Half A Sixpence

4
Reviewer's Rating

I know I’m always banging on about structure, and what happens when you get it wrong in a musical, but there’s a reason for that, and Half A Sixpence which has just opened at The Noel Coward Theatre with impeccable credentials, rather proves my point.

This production, is what the Americans call a ‘revisal’, and for this particular job it’s hard to think of a better qualified team for this most English of musicals.

Julian Fellowes has re-visited the original source material, H G Wells’ semi-autobiographical Kipps, and George Stiles & Anthony Drewe have not only worked their magic on the existing David Heneker numbers, but also interpolated some of their own, some of which work better than others.

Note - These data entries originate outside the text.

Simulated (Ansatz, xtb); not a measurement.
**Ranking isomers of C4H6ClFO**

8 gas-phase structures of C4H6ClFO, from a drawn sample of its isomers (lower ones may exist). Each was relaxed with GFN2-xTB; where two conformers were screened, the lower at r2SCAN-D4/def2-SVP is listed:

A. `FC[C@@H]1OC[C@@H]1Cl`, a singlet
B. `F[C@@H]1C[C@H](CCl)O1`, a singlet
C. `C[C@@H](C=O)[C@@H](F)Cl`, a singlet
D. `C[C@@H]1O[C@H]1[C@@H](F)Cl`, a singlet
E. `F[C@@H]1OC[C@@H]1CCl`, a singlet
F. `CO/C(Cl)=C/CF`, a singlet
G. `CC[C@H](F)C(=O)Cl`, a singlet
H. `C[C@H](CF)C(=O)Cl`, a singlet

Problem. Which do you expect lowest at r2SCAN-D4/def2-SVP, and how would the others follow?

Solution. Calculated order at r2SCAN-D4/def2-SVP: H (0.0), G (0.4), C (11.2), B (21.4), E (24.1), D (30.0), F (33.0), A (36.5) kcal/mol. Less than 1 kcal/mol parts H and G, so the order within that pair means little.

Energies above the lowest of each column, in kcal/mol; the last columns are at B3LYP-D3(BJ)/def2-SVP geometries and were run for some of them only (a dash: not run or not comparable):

The story concerns Arthur Kipps (the astonishing, gravity-defying, Charlie Stemp) who is left a fortune by his estranged grandfather, loses it, and makes another; along the way realising that money can’t buy you happiness. The message is essentially ‘to thine own self be true’. Oh, and there are two women in his life he has to choose between.

Successful commercial musicals of the ‘classic’ type (of which this is absolutely one, and yes I know there are exceptions, but this show is as text-book as they come…) work in a particular way, and you deviate from this at your peril, as it’s what the audience is pre-programmed to expect.

In the opening scene you have an musical number which defines the world, and often sets up the premise and identifies the lead character, the one in whom you’ll be investing your emotional energy for the evening. Once the lead character is defined, the next job is to define what they want, as that will dictate their actions throughout the rest of the show.

David Heneker’s original opens with Kipps working in a drapers shop with the musical number ‘All in the Cause of Economy’. Having defined his world, he goes off to see the girl he loves, Ann, giving her the titular ‘Half a Sixpence’ and thereby defining for the audience that no matter whatever else happens in the evening, it is she whom he really wants. He may be lead astray, but everything he does will just be an education on the road back to the love of his life.

In this version ‘Half a Sixpence’ is the song which opens the show. We see Kipps and Ann as children in a sort of prologue, then skip ahead a few years to where he’s working in a drapers. After a new and perfectly fine opening number from Stiles and Drewe we see all the lowly paid staff in the store at night dreaming about what they want most in the world, which usually amounts to money, or what it can buy. What does Kipps want? A banjo… Do I care? No, not really. He then goes off to meet a woman with whom he falls in love, Helen. However, as an audience member I’ve sort of switched off. We’re twenty minutes in, and in spite of all the Flash Bang Wallop! (of which there really is plenty) I have no emotional attachment with the lead character. As a result the first act feels a lot longer than its hour and a half…

As this is a musical comedy, naturally he loses the woman he loves at the end of act one, and finally gets her at the end of act two. A few ‘Downton Abbey Oddities’ creep in along the way from Fellowes’ book – there’s a joke about Stinking Bishop cheese, for example, which wasn’t produced until 1972, more than 60 years after the action of the show is set.

All in all, the show is a missed opportunity, and if they fixed the opening twenty minutes it could be a hit. As things stand, I really don’t see this being the case. Still, it looks good, is well choreographed (Andrew Wright) and has a new star in Charlie Stemp as the lead. Good luck!